Def Leppard were well into the recording of third album Pyromania when they decided co-founding guitarist Pete Willis would have to go.

His drinking problem had become exacerbated to the point that, while tracking the song “Stagefright,” he was incapable of playing. Producer Mutt Lange refused to work with him any longer. Willis was sent home from London to Sheffield to sort himself out – but the rest of his bandmates had already decided they didn’t want him to return.

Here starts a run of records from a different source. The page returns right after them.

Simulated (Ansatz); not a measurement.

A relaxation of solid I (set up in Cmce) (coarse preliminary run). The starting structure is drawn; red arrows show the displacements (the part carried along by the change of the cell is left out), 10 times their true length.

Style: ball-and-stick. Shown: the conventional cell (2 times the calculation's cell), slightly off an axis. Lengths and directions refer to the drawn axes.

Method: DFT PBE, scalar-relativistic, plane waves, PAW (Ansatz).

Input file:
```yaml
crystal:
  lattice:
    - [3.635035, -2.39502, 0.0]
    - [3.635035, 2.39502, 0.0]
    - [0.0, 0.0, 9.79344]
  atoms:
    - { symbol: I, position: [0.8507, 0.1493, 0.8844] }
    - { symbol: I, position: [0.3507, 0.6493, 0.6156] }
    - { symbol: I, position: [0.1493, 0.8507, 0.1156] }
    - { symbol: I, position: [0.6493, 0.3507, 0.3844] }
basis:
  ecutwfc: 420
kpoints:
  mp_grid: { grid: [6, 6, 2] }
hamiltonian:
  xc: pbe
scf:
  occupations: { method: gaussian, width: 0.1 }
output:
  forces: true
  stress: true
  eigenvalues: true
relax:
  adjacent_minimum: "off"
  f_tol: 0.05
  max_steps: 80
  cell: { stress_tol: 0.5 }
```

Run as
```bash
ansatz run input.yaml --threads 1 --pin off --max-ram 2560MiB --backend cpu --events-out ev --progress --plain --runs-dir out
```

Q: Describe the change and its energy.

Singer Joe Elliott drew the short straw of breaking the news, after having previous experience in firing Tony Kenning, Pete Martin and Frank Stuart-Brown. The frontman called Willis on July 10, 1982, but the guitarist asked for a meeting to clarify matters. That took place the following day, with the guitarist’s departure confirmed. “He was nice about it,” said Willis of Elliott’s call in the 1987 band biography Animal Instinct. “I said I wanted to come down and talk about it. I didn’t want to change their minds as much as ask why – although deep down, I knew why.”

Def Leppard already had their replacement lined up. In fact, they’d invited guitarist Phil Collen to leave his glam-metal band Girl the previous year, since the thought of removing Willis had already occurred to them. Collen said no in 1981, but he wasn’t going to say no again. Elliott had called him after getting off the phone with Willis, inviting him to a meeting on July 12.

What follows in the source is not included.